Reputation: 149
I have this dataframe containing rows of strings and IDs. I call this history.
history
ID string
1.1 a b b b c c s d s ....
1.2 a b b b b c s s d ....
2.1 a c c s s d b d b ....
2.2 a c s c s d b d b ....
3.1 a z z x d b d d f ....
3.2 a z x z d d f b d ....
...
The strings in each row are quite long. IDs belonging to the same number like 1.1 and 1.2 have similar strings with minor differences. 1.1 and 2.2 though will have larger differences between them. There are around 70 rows in the original data.
test
string
a c c c s s d b d b....
My goal is that if i have another dataframe containing a string that isnt present in "history" I would like to find what ID in "history" it matches best to. I know there are plenty of text matching methods that can do this. My issue comes from the fact that I cannot match the whole string in "test" against "history".
The whole point of this is to see if i can figure out which ID the string in "test" belongs to without having to match the whole string. One idea i've thought of is to filter out history as we make more matches in test.
My expected output: Here I am assuming the match starts with the first character of the string in "test "against first characters of the strings in "history". And we go character by character. Both these assumptions are not fixed. Also the lengths of the strings in "history" and "test" can be different.

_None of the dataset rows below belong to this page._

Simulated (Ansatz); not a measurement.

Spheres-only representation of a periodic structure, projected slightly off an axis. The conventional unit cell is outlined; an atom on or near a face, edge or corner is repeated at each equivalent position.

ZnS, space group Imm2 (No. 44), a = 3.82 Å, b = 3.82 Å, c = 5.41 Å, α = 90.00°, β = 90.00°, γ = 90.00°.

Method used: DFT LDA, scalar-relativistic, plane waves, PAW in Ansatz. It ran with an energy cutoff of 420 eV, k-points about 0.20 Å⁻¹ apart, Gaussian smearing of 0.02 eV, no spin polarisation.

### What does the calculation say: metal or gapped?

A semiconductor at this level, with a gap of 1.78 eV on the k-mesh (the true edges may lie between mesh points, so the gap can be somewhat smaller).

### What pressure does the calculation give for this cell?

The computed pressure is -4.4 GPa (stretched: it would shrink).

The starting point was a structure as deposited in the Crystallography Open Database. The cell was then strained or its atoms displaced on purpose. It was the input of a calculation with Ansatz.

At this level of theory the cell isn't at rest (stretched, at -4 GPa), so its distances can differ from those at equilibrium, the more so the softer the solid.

The first character "a" from "test" is a match to all in "history". So no filteration happens in this case.
test
string
a
result:
history
ID string
1.1 a b b b c c s d s ....
1.2 a b b b b c s s d ....
2.1 a c c s s d b d b ....
2.2 a c s c s d b d b ....
3.1 a z z x d b d d f ....
3.2 a z x z d d f b d ....
...
The second character is "c". Here to make sure we are not matching a random "c" from somewhere in "history" I think establishing a rule will be helpful. Something like a match occurs if "a" then "c".
test
string
a c
result:
history
ID string
2.1 a c c s s d b d b ....
2.2 a c s c s d b d b ....
This has already narrowed down the match to history ID 2.1 and 2.2. Frankly we can even stop here as I said before the differences between those two are minute. SO in conclusion as soon as history has been filtered down to just one ID it should output which ID had the best match to the "test" string.
Upvotes: 1
Views: 715
Reputation: 36
Building on top of the excellent example given above by AntoniosK:
You could apply some weighting factor for each column. So if column 1 is very important then multiply that with 10.000 and the second column only with 1.000. Then sum the values row-wise and find the highest sum to get the best fitting strings.
(Aka a b c d e f matches a b c x x x better than a b x d e f does)
library(tidyverse)
df = data.frame(ID = c(1.1,1.2,2.1,2.2,3.1,3.2),
string = c("a b b b c c s d s",
"a b b b b c s s d",
"a c c s s d b d b",
"a c s c s d b d b",
"a z z x d b d d f",
"a z x z d d f b d"),
stringsAsFactors = F)
# string to test
test <- "a c c c s s"
weights <- c(1000,100,10,10,10,10,10,10,10)
df_answer <- df %>%
separate_rows(string) %>%
group_by(ID) %>%
mutate(test = unlist(strsplit(test, split = " "))[row_number()]) %>%
mutate(scores = (string == test) * weights) %>%
summarise(scores = sum(scores, na.rm = TRUE)) %>%
filter(scores == max(scores))
# A tibble: 2 x 2
# ID scores
# <dbl> <dbl>
#1 2.1 1120
#2 2.2 1120
Upvotes: 0
Reputation: 16121
Here are two tidyverse
solutions that will return the ID
value(s) with the maximum number of matches with your test string and the number of matches:
df = data.frame(ID = c(1.1,1.2,2.1,2.2,3.1,3.2),
string = c("a b b b c c s d s",
"a b b b b c s s d",
"a c c s s d b d b",
"a c s c s d b d b",
"a z z x d b d d f",
"a z x z d d f b d"),
stringsAsFactors = F)
library(tidyverse)
# string to test
test = "a c c c s s"
Option 1 (considering matches at any position)
df %>%
separate_rows(string) %>%
group_by(ID) %>%
mutate(test = unlist(strsplit(test, split = " "))[row_number()]) %>%
na.omit() %>%
summarise(matches = sum(string == test)) %>%
filter(matches == max(matches))
# # A tibble: 2 x 2
# ID matches
# <dbl> <int>
# 1 2.1 4
# 2 2.2 4
Option 2 (considering consecutive matches)
df %>%
separate_rows(string) %>%
group_by(ID) %>%
mutate(test = unlist(strsplit(test, split = " "))[row_number()]) %>%
na.omit() %>%
summarise(matches = sum(cumprod(string == test))) %>%
filter(matches == max(matches))
# # A tibble: 1 x 2
# ID matches
# <dbl> <dbl>
# 1 2.1 3
Upvotes: 1